With a smile on his face, Lou Williams said the way to keep 76ers rookie Marreese Speights interested is to feed him a dunk.

In last night's 104-96 win over the Houston Rockets at the Wachovia Center, Williams and Speights combined for more than just tongue-in-cheek banter. They teamed up for 30 points.

"You've got to keep Marreese interested," Williams said of his rookie teammate. "And the way you do that is get him a dunk. After you do that, he'll block shots and he'll rebound."

Speights had 15 points (six of which came off dunks), eight rebounds and four blocked shots. One of those dunks was an important put-back slam with 1 minute, 39 seconds left. Williams had 15 points and eight assists.

But the number with a Texas-size margin was fastbreak points: The Sixers outscored the Rockets, 29-9.

Was that the best the Sixers can run?

"That was pretty good," coach Tony DiLeo said.

Actually, the 29 fastbreak points were a season high.

It was the usual Sixers' high-flying show, led by Andre Iguodala, Thaddeus Young and Speights, that eventually broke the plodding Rockets and big man Yao Ming.

Even with that disparity, the Sixers never allowed the 14,858 in attendance to rest their Thunderstix.

In the third, the Sixers led by 11. The lead was quickly five. In the fourth, they led by 15, but that edge sank to four in a hurry. The hosts would miss a free throw, of which they missed 16, and the Rockets would hit a three, of which they hit five.

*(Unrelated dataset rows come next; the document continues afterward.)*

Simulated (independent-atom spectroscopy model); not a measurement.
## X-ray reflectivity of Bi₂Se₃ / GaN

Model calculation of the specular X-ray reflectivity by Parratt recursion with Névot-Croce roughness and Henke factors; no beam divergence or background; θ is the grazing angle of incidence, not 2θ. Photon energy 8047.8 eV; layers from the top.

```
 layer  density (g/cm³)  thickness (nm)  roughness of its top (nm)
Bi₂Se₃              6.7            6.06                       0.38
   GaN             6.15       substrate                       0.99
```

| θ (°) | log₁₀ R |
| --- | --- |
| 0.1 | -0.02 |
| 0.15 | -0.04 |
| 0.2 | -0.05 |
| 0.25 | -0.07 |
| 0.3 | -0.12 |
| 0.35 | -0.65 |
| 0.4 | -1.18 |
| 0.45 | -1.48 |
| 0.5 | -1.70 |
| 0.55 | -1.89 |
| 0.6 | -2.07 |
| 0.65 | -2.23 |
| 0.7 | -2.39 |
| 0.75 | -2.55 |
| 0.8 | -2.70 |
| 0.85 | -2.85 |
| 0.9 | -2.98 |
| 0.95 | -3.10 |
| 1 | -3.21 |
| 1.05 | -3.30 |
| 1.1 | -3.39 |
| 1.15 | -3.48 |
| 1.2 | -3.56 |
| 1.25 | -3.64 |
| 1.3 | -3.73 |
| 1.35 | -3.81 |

But considering how things have gone lately for the Sixers, nothing mattered other than walking off the court with a victory.

Before the game, the Sixers had lost six of their last seven and finished a six-game road trip with a 1-5 record. After the win over Houston, a top-tier Western Conference team, they are 14-20.

The Rockets are 21-15. They are 1-4 in their last five games and 10-11 on the road this season.

Iguodala led the way with 28 points. Argentina native Luis Scola paced the Rockets with 18.

The Sixers had not played at home since Dec. 20, a loss to the Indiana Pacers. DiLeo said at the shoot-around yesterday morning he was worried that his guys were still gassed from their 10-day Western swing.

"I was a little scared because we were sluggish," DiLeo said. "They must have gotten a good rest [yesterday] afternoon."

"I could see that at shoot-around," Iguodala agreed. "Guys were tired, guys were still going to bed at 5 a.m. from West Coast time."

So what changed from morning to evening?

"Went home and slept for a few hours," Iguodala said. "Although my phone kept ringing."